5 Marriage Lessons

5 lessons I learned in 5 years of marriage

Of course I am not a relationship guru. I have only been married for 5 years and in these past 5 years I have learned a few lessons and I am still learning as I go. My husband and I recently celebrated our 5th year anniversary and it made me very reminiscent of the past 5 years as a married couple and what I have learned thus far.

Here’s a little backstory about us. I got married at the relatively young age of 24 to my husband who is 8 years older than me. We met each other in Med School where he courted me like the perfect gentleman he is. From the moment we started dating, we knew we were working towards marriage and dated for 4 years before our wedding day.

We’ve had our ups and we’ve had our downs like any married couple but that is what marriage is aboutā€¦ for better or for worse. We’re in it for the long haul and look forward to many more years and many more lessons learned.
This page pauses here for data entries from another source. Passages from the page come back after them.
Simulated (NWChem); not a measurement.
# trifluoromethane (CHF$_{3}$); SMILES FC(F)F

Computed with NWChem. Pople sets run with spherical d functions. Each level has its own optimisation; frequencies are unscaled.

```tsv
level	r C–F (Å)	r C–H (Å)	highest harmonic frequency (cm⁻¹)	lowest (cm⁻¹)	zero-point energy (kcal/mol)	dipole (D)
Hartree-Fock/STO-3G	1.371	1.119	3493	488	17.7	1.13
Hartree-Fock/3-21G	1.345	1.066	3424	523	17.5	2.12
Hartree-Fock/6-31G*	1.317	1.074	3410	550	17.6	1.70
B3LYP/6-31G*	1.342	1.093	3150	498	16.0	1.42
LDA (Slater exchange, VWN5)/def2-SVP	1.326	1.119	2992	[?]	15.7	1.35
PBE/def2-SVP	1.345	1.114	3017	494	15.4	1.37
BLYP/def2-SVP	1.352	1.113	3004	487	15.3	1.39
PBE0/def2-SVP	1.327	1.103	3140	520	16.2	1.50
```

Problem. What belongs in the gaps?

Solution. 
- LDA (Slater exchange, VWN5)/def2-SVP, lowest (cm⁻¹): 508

Here’s 5 lessons I learned in my 5 years of marriageā€¦.

  1. Communicate, Communicate, communicate

Of course everyone knows communication is key in any relationship but for some reason poor communication seems to exist in most relationships anyway.

Communication is not only about talking and letting your partner know how you are feeling, what is bothering you, what would make you happy, your insecurities etc.., it is also about listening and being ready to receive what your partner is trying to communicate to you. Listening is just as important as speaking up. It isn’t about hearing what you want to hear, it is about making the effort to understand what your partner is saying, this includes keeping an open mind.

Communication is also about asking questions. Sometimes just asking the necessary question can strike up a much needed conversation. Asking questions also helps with clarity and understanding. If you don’t understand or don’t know something, simply ask.

It isn’t advisable to bottle up thoughts and emotions as this just leads to an explosion of emotion or an argument later on. It is better to let your partner know how you are feeling and what is wrong sooner rather than later. However it is also important to ensure it is at a neutral time and place when and where your partner is more likely to listen, understand and come to a compromise.

At the height of an argument is not the time to release all that bottled up feelings and thoughts you have been keeping locked away. Your partner is less likely to receive what you have to say if emotions are already running high or he/she is in a rush or tired or in the midst of an important activity.

It is also important to remember to not raise your voice no matter how upset and frustrated you get. Remain calm and take a break from the conversation if things may be getting too heated.

2. The Honeymoon phase does not last forever

As a relationship progresses, it isn’t expected to stay the same. That magical beginning phase filled with newness and excitement isn’t going to last forever and that is perfectly normal.

As the marriage progresses, financial obligations arise, children come into the picture, and so do career changes, added responsibilities, shifts in family dynamics and time constraints. With all these added components no wonder the honeymoon phase is replaced with a more realistic and less magical version of marriage. And that is okay and completely normal. The end of the honeymoon phase just means the marriage has graduated to the next level.

3. Be open to change but don’t force it upon your partner

The person you marry is not going to remain that same person forever. As the years go by your partner is expected to change, adapt and mature as life goes on. Of course you can’t expect the man or woman you married at whatever age to remain the exact same way 10-20 years later after some kids, a few hardships and some added maturity. Change is inevitable and you need to be open to receiving that change.

However at the same time you shouldn’t force change upon your partner. You can’t expect to mold the person you married into whatever version you want them to be. You married them a certain way and can’t expect a completely different person a few years later. That’s just not fair to the person being forced to change.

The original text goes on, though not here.